Example 1: k-means on digits

  • Let's take a look at applying k-means on the same simple digits data that we already saw.
  • Here we will attempt to use k-means to try to identify similar digits without using the original label information.

Recall that the digits consist of 1,797 samples with 64 features, where each of the 64 features is the brightness of one pixel in an 8×8 image:


In [ ]:
from sklearn.datasets import load_digits
digits = load_digits()
digits.data.shape

In [ ]:
kmeans = KMeans(n_clusters=10, random_state=0)
clusters = kmeans.fit_predict(digits.data)
kmeans.cluster_centers_.shape

What do these clusters look like?


In [ ]:
fig, ax = plt.subplots(2, 5, figsize=(8, 3))
centers = kmeans.cluster_centers_.reshape(10, 8, 8)
for axi, center in zip(ax.flat, centers):
    axi.set(xticks=[], yticks=[])
    axi.imshow(center, interpolation='nearest', cmap=plt.cm.binary)

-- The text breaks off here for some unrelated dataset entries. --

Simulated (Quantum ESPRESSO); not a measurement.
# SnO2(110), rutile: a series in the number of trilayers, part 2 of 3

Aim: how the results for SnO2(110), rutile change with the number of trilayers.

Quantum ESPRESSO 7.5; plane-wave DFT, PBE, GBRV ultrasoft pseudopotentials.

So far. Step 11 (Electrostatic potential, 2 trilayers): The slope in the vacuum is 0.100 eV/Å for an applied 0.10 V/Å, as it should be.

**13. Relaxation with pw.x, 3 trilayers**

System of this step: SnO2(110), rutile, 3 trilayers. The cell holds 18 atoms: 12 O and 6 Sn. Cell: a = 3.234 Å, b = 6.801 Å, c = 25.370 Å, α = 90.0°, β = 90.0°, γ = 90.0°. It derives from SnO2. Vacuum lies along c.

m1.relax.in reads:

We can have a look at the true labels of the datapoints assigned to a cluster:


In [ ]:
cluster_no = 6
digits.target[(clusters == cluster_no)]
  • Obviously, there is a mismatch between the cluster numbers and the labels.
  • We can fix that using the true labels:

In [ ]:
from scipy.stats import mode

labels = np.zeros_like(clusters)
for i in range(10):
    mask = (clusters == i)
    labels[mask] = mode(digits.target[mask])[0]

Now we can check how accurate our unsupervised clustering was in finding similar digits within the data:


In [ ]:
from sklearn.metrics import accuracy_score
accuracy_score(digits.target, labels)

With just a simple k-means algorithm, we discovered the correct grouping for 80% of the input digits! Let's check the confusion matrix for this:


In [ ]:
from sklearn.metrics import confusion_matrix
mat = confusion_matrix(digits.target, labels)
sns.heatmap(mat.T, square=True, annot=True, fmt='d', cbar=False,
            xticklabels=digits.target_names,
            yticklabels=digits.target_names)
plt.xlabel('true label')
plt.ylabel('predicted label');

Just for fun

  • We can use the t-distributed stochastic neighbor embedding (t-SNE) algorithm to pre-process the data before performing k-means.
  • t-SNE is a nonlinear embedding algorithm that is particularly adept at preserving points within clusters.

Let's see how it does:


In [ ]:
from sklearn.manifold import TSNE

# Project the data: this step will take several seconds
tsne = TSNE(n_components=2, init='random', random_state=0)
digits_proj = tsne.fit_transform(digits.data)

# Compute the clusters
kmeans = KMeans(n_clusters=10, random_state=0)
clusters = kmeans.fit_predict(digits_proj)

# Permute the labels
labels = np.zeros_like(clusters)
for i in range(10):
    mask = (clusters == i)
    labels[mask] = mode(digits.target[mask])[0]

# Compute the accuracy
accuracy_score(digits.target, labels)

In [ ]:
mat = confusion_matrix(digits.target, labels)
sns.heatmap(mat.T, square=True, annot=True, fmt='d', cbar=False,
            xticklabels=digits.target_names,
            yticklabels=digits.target_names)
plt.xlabel('true label')
plt.ylabel('predicted label');